In my experience, startups want to demonstrate efficacy about basic things: weight removed, increased revenue, personal productivity, product safety, etc.
This kind of research lends itself extremely well to protocol templates: a standardized sequence of steps to locate the participants, collect the data, and decide the results. These steps could be performed by a website. I’ve posted a story of how that might work here.
Without such a project, founders have two options:
Perform the study themselves. The scientific background and time required to design a study well is non-trivial, as is the expertise necessary to create participant waivers. There are also significant time costs in setting up the data collection, and performing the analysis. At the end, the study will be greeted somewhat skeptically.
Pay a University or Contract Research Organization to perform the study. This is expensive, which I believe is why more founders aren’t doing it.
This project creates a third option:
Use a standard template then get back to work.
Which may be imperfect, but is still a pretty appealing value proposition.
This kind of research lends itself extremely well to protocol templates
This is not at all self-evident to me. How, for example, would you demonstrate product safety (for a diverse variety of products) via a standard template?
Use a standard template then get back to work.
I don’t see how a “template” frees one from
significant time costs in setting up the data collection, and performing the analysis.
Research costs money and requires competent people. If it were possible to do meaningful research on the cheap just by reusing the same template, don’t you think it would be a very popular opinion already?
This is not at all self-evident to me. How, for example, would you demonstrate product safety (for a diverse variety of products) via a standard template?
Templates not template. I think if you know roughly which bodily systems a product is likely to effect, the questions are not so diverse.
My background is not in question selection (it’s ML and webapp programming), but here goes some general question ideas for edible products:
I have/have not felt sick to my stomach in the last 24 hours. (standardized 1-7 to rate severity)
I have/have not felt dizzy in the last 24 hours. (standardized 1-7 to rate severity)
The mandatory questions are intended to give LessWrong / everyone a say in what startups will test their products for—NOT to provide a 100% guarantee of general safety (the FDA already handles that). We should use these questions to learn about unanticipated side effects.
Research costs money and requires competent people. If it were possible to do meaningful research on the cheap just by reusing the same template, don’t you think it would be a very popular opinion already?
I’m hope it will do something akin to what Google Translate did for translation: lower the cost for modest use cases. If you want a high quality translation (poetry) you still need to hire a good translator. However, if you are willing to accept a reasonably good level of translation quality, it’s now free.
I agree it’s weird that somebody else hasn’t noticed. testifiable.com is the closest I’ve found. I’ve already spoken with Testifiable founder’s and invited them to this thread.
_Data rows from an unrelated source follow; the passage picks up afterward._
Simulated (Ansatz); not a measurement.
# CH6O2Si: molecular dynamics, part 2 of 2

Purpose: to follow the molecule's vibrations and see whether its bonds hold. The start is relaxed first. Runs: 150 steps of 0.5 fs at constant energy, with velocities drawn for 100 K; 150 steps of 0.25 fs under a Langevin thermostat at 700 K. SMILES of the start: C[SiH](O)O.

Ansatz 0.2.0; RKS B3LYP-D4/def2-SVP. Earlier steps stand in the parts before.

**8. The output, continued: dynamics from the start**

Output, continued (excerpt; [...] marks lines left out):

I’m hope it will do something akin to what Google Translate did for translation
There is a critical difference: Google Translate does not guarantee the quality of results and, in fact, often generates something close to garbage. It may produce a “reasonably good level of translation quality” or it may not and that’s fine because it made zero promises about its capabilities.
You are planning to set yourself up as a standard of research which means you must generate better than adequate results every single time.
P.S. Oh, and a random thought. What do you think 4Chan will do with your “webapp”? X-)
Hmm. I’m confused. Let’s look at something slightly more extreme than what we’re talking about and see if that helps.
Level 0: Imagine we make a product study as good as possible, then allows anyone to perform the same study with a different product. Some products “shouldn’t” be tested that way, but I don’t see how a protocol like that will produce garbage (they will merely establish “no effect”).
Level 1: We broaden to support more companies, and allow anyone to perform those studies as well.
Level 2: After a sufficient number of companies have had their experiment created, we take the protocols and create a “build your own experiment constructor kit” which allows for an increasingly large number of products to receive a good test.
Level 3: As we add more and more products to the adaptable system, we reach the point where most product claims have a community ratified question for them, and the protocol is stable. You might not be able to test 20% of the things that you’d like, but for the other 80% you can test those just fine.
Please let me know where you believe that plan breaks. Actual plan will likely differ of course, but we need something concrete to talk about or I’m going to keep not understanding what sounds like potentially constructive methodology advice.
P.S. Oh, and a random thought. What do you think 4Chan will do with your “webapp”? X-)
Perform some hilarious experiments! Hopefully we get publicity from them :D
Well, I still don’t understand how it’s supposed to work.
Let’s take a specific example. For example there is a kitchen gadget, Sansaire sous vide circulator, that was successfully funded on Kickstarter. Let’s pretend that I’m one of the people behind the project and I’m interested in (1) whether people find that product useful; (2) whether the product is safe.
How would the product study go in this particular example? Who does what in which sequence?
I described an overview in a different thread, but that was before a lot of discussion happened.
I’ll use this as an opportunity to update the script based on what has been discussed. This is of course still non-final.
The creator of the sous vide machine (Tester) would register his study and agree to the terms.
The Tester would register this as a food-related study, automatically adding required safety questions.
The Tester would perform a search of our questions database and locate customer satisfaction related questions.
The Tester would click “start the experiment”.
Our application would post an ad seeking participants.
The participants would register for the study, once a critical mass was reached our app would create a new instance of the data collection webapp.
Once the study period is complete, the data collection app signs and transfers the participant data back to our main app. The analysis is performed, the study is posted publicly, and the Tester is notified of the results via email.
Okay, hope (and the link to my earlier user story) helps make things more clear. If you see issues with this please do bring it up—finding and fixing issues early is the reason I started this thread.
You’re describing just the scaffolding, but what actually happens? All the important stuff is between points 6 and 7 and you don’t even allocate space for it :-/
The link I gave to the data collection webapp describes the data collection more depth, which I believe is what you are asking about between 6 and 7.
From that url:
Core function:
Every day an SMS/email is sent to participants with a securely generated one time URL.
The participant visits this URL and is greeted with a list of questions to answer.
Potential changes to this story:
If the URL is not used within 16 hours, it expires forever.
If a participant does not enter data for more than 3 days, they are automatically removed from the study.
If a participant feels that they need to removed from the study, they may do so at any time. They will be prompted to provide details on their reasons for doing so. These reasons will be communicated to the study organizer.
The study organizer may halt the study for logistical or ethical reasons at any time
No, not really. Recall the setting—I am about to produce a sous vide circulator and am interested (1) whether people find that product useful; and (2) whether the product is safe. I see nothing in your post which indicates how the process of answering my questions will work.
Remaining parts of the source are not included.